- 12 ounces ground pork
- 2 eggs
- 1/2 cup cornstarch
- 2 1/2 tablespoons cornstarch, divided
- 2 spring onions, finely chopped
- 1 (3/4 inch thick) slice fresh ginger, finely chopped
- 2 teaspoons salt
- 1 teaspoon soy sauce
- 6 tablespoons vegetable oil
- 1/2 cup chicken broth, or as needed
- 1 tablespoon water
- Combine pork, eggs, 1/2 cup plus 1 1/2 tablespoon cornstarch, spring onions, ginger, salt, and soy sauce in a large bowl. Mix well and form into 8 balls.
- Heat oil in a large wok over medium heat. Cook meatballs in the hot oil until golden brown, 3 to 5 minutes. Transfer to a paper towel-lined plate using a slotted spoon.

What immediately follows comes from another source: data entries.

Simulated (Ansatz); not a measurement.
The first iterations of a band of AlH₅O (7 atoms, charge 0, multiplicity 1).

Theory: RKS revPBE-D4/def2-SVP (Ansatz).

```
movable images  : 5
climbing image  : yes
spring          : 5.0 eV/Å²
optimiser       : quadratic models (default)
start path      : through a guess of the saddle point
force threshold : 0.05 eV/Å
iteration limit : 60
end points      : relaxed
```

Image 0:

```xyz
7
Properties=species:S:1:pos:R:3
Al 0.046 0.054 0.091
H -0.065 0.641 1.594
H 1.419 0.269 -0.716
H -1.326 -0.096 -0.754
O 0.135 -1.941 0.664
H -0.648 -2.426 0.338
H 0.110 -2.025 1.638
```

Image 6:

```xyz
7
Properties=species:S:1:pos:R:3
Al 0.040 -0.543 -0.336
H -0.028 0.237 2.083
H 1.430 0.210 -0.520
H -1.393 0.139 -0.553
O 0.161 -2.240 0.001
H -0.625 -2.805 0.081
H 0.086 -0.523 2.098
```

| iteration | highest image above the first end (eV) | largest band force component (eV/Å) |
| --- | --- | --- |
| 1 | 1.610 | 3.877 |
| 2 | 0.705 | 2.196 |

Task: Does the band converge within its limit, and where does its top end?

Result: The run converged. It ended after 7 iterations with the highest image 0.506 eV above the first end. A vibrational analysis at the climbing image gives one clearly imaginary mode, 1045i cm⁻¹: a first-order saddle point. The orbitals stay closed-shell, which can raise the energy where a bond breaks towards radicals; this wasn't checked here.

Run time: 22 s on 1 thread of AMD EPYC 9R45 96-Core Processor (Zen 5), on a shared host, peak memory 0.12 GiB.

- Drain all but 2 tablespoons oil from the wok. Return meatballs to the wok; add enough chicken broth to just cover meatballs. Bring to a boil. Reduce heat to low; simmer until meatballs are no longer pink in the center, about 15 minutes.
- Mix remaining 1 tablespoon cornstarch with water in a bowl. Stir into the wok until chicken broth thickens, 3 to 5 minutes. Transfer to a serving dish.